Both Silverman and Graboff immediately wanted to know, however, what this would mean for Conan. As the three men discussed it, they agreed that he surely would not be thrilled with this development. Graboff asked Zucker who was going to break the news to Conan, and Zucker immediately acknowledged it was his responsibility and promised to do it—but first they needed to get Jay signed.

With Zucker having already secured Jay’s verbal agreement to a new deal for ten p.m., Graboff approached Ken Ziffren with a simple enough proposal—an extension for Jay, with more money because he would now be in prime time.

Ziffren responded with a request like none other Graboff had ever heard in more than twenty years in the business. He asked for a four-year pay-and-play contract. Everybody in Hollywood knew what a pay-or-play deal meant: The performer was paid in full for his two-year or four-year or whatever commitment, even if he was removed from the job at an earlier date. When shows got canceled, stars and writers with pay-or-play deals got their checks for the amounts negotiated at the start, and they couldn’t sue for damages, claiming their career had been ruined; if a network chose to, it could also bench the performer for the life of the deal. If they decreed the star would sit at home for eighteen months, he would sit at home for eighteen months.
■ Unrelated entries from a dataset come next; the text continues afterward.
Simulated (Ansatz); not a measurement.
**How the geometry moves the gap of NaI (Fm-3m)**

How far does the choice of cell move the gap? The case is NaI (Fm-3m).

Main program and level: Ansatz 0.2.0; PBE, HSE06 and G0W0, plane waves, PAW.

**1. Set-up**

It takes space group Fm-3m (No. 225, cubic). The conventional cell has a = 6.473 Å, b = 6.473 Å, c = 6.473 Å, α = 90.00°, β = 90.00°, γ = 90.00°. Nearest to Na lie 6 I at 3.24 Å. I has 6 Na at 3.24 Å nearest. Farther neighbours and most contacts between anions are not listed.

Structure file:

What Ziffren wanted for Leno was substantially different. Pay and play meant that for the agreed-upon time the network guaranteed both to pay the negotiated salary and to keep the star’s show on the air. And if the contract were to be breached in that time, the performer had the right to sue, claiming damage to his career. In addition, a breach would mean instantaneous freedom for the star: no being sent to the beach.

Clearly the last element had been on Jay’s mind. He wanted no possibility that NBC could keep him off television again.

Graboff blanched at both the pay-and-play notion and, especially, its four-year duration. That provision, fortunately, he was able to negotiate down to only the first two years of the four-year deal; after that, specific ratings considerations were put in place that would determine whether NBC could cancel the show. The message Graboff took away with him, which he assumed came indirectly from Jay, was that this new show might take time to build and that NBC needed to agree to leave it alone, without getting worked up about things like “making the quarter.”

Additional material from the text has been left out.